When your top typing speed is 50 words per hour, working towards a degree might feel out of reach. Not for Dawn Faizey-Webster. Despite it taking up to three weeks to complete a three-hour exam, she graduated from The Open University with a BA (Hons) in Ancient History and is now studying an MA in History of Art.
The former teacher was left with locked-in-syndrome after a stroke, which left her with complete paralysis of almost every muscle in her body except for her left eye.
Faizey-Webster's only way of communicating with family, friends and the OU is by computer, which she activates using only tiny head movements and blinking. Yet despite these difficult circumstances, she decided to undertake a History degree: “I wanted to prove to myself and to others that it was still me,”
“I chose the OU because they were the first consideration when it came to distance learning. Once I took the first module I found them to be excellent in terms of the teaching materials and the support given.”
Six years later, in 2014, she graduated with a 2:2 in and is now half way through her MA: “I have decided to do an MA because I enjoyed taking my degree and so I didn’t want to stop. Also, I have set myself the ultimate goal of doing a PhD so an MA is the next logical step.”
Whatever your circumstances, whatever your lifestyle, if you have the drive and determination to succeed, The Open University will support you every step of the way.
“My advice to others would be ‘why not?’” says Faizey-Webster. “If it’s something in the back of your mind then give it a go. It’s no good thinking that you can’t do, if you don't try – and that goes for those that consider themselves too old as well.”
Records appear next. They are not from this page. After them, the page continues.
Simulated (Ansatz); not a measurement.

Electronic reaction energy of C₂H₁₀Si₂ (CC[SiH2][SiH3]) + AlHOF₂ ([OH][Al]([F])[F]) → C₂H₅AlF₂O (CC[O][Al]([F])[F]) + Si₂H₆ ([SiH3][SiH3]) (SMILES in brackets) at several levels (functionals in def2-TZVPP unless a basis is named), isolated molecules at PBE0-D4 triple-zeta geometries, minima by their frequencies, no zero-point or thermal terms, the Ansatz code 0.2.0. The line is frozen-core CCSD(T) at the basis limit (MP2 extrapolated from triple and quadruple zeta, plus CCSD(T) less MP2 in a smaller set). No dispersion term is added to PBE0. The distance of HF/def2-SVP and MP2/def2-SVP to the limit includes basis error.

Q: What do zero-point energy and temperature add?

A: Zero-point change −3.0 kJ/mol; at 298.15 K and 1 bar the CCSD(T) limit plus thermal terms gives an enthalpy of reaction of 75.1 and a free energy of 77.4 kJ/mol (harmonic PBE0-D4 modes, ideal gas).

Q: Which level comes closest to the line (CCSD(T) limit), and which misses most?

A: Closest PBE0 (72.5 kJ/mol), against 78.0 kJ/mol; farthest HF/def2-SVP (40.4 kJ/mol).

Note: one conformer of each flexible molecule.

We Spoke to Jennie Augustyniak, Senior Student Services Manager at The Open University, to find out more about the services and support available at the OU, to help those with difficult circumstances, like Dawn, to realise their dreams.
How did Dawn initially approach the OU?
Like the majority of OU students, Dawn registered online. As part of this process she told us about her disability and completed a Disability Support Form. This alerted her Student Support Team and Disabled Student Services to her additional needs. By exploring how Dawn’s disability would affect her studying in terms of travel, access to buildings, reading materials, producing written work, taking notes and speaking, the OU could begin to tailor Dawn’s learning experience.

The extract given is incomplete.